Kingston Lacy is a 17th Century house, surrounded by extensive parkland, in east Dorset, home to the Bankes family for hundreds of years and now managed by the National Trust. At Christmas they opened a few of the rooms, set out for an Edwardian Christmas.
One of the outbuildings is the old laundry. Normally there is a display of old linens and laundry items, but over Christmas it had been turned into a craft activity space and a spot to meet Santa.
I remember making paper chains just like this when I was a child. Maybe not quite as many!
At the other end of this long room, a cosy corner had been set aside for visits to Santa. He must have been on a tea-break when I visited.
The main house also had a few craft activities going on. In one of the other downstairs servants’ rooms there was an opportunity to make some further traditional decorations, using dried orange slices. You could then hang them on the adjacent Christmas tree. Using my advanced crafting skills I made the one on the right, in the above picture.
In the summer a larger number of the upstairs rooms are open to the public, but during this Christmas opening, lots of the effort had gone into dressing these rooms in the servants quarters. Almost every room had a real tree. I liked the hand crochet decorations on this small tree. Luckily they did not expect us to make these. I touched one of them to see if they had been starched, but they did not appear to have been. Often small decorations such as these are dipped in starch to give them more substance. Did you know that starch first came to England in the 1560’s? A Dutch lady named Dinghen Van der Plasse helped to popularise it when she moved to London and set up her starching business. This new product allowed ruffs to become more stable and so develop to huge sizes, which is why Elizabethan portraits are full the nobility (both male and female) wearing them.
Kingston Lacy has a fine collection of artworks, including a number of portraits featuring ruffs and lace collars. Unfortunately the curtains were drawn closed in most of the rooms during this visit ( to highlight the Christmas lights) so I was not able to photograph them this time. I did manage to capture a rather fuzzy view of this portrait of King Charles I’s elder children. His son Charles is wearing a rather fetching collar. This is a 17th century copy of a Van Dyke painting, in the Royal Collection. Collars (or bands as they are correctly named) with these pointed edges like this were colloquially called ‘Van Dyke’ collars, as this fashionable court artist produced so many portraits of the nobility wearing this style of collar.

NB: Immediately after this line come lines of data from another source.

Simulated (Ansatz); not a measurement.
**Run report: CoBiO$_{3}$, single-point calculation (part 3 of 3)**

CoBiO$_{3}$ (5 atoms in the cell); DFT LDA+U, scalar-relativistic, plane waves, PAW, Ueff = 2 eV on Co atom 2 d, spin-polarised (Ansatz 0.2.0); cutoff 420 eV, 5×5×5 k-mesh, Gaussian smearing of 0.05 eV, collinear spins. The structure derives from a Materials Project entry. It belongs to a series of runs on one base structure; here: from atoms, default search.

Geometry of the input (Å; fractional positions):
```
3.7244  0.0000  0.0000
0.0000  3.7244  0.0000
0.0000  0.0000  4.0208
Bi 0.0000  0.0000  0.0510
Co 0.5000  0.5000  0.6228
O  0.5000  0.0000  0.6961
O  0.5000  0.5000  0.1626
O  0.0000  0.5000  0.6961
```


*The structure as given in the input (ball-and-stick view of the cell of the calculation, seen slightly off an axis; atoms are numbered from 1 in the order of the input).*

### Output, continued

In the main saloon visitors were invited to replicate an Edwardian Christmas by playing popular board games, such as dominoes and draughts, beneath the beautiful tree.
In another corner of the room a small writing desk was set aside for us to write Christmas cards. They had printed facsimiles of some charming old cards for people to use. Daphne, Viola and Ralph were the children of the Bankes family during this Edwardian period.
Only a couple of the main upstairs rooms (the saloon and the dining room) were open during this season. The dining room was set for dinner of course.
In the corner, a side table was set aside with presents for the servants.
Here you can see some examples of these, mainly practical, presents.
Copies of the present lists were available for us to view. As mentioned in the sign, most of the servants received dress lengths. The stable men got warm socks and the 1st Footman a walking stick. However the Cook received a leather travelling case and the Butler a silver pencil, much nicer gifts, as befitting their station. I expect they also had some a bit of a drink downstairs too. We visitors certainly could have, as staff downstairs were offering thimblefuls of sherry and small pieces of cake as we left. Very warming if you had been out walking in the grounds, as many visitors had.